As Rick Hess explains, the higher education landscape has changed considerably since the creation of the Federal Pell Grant Program:
Americans are justifiably fond of programs that help make college affordable today while sticking future taxpayers with the bill. That said, at least four major changes have unfolded since the Pell was created. One is an explosion of data on institutional quality and what students actually learn in higher education, and the attendant focus on accountability. Second is the dramatic growth of for-profit postsecondary education. Third is the availability of online learning. Fourth is the massive increase in “nontraditional” students.

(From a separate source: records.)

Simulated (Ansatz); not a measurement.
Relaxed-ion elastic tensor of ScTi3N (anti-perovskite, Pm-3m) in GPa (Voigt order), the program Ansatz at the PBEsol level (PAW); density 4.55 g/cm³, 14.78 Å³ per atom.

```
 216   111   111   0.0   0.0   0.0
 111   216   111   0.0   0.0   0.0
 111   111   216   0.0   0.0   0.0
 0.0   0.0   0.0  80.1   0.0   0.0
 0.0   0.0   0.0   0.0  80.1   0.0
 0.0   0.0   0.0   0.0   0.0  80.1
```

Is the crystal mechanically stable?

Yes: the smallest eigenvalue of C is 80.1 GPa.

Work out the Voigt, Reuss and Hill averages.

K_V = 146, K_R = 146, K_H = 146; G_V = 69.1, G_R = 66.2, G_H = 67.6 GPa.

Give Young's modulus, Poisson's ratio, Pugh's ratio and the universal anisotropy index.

In light of these changes, Rick suggests a new approach:
We could transform Pell into something more like a federally funded education savings account that recognizes the mix-and-match opportunities and lifetime learning dynamic of the 21st century while incentivizing just that behavior. The bigger point is that the kind of creative rethinking about spending and budgets that’s so essential in K-12 is equally critical, but perhaps even less evident, when it comes to higher ed.
Here’s one tack: Shorten the eligibility window, reward students and institutions for expeditious progress in completion and employment, and permit students to retain half of any unspent Pell dollars in a dedicated account for future education.
I can see why higher ed administrators reluctant to change how they do business might be reluctant to embrace this approach, but the case from the perspective of taxpayers and students looks fairly clear.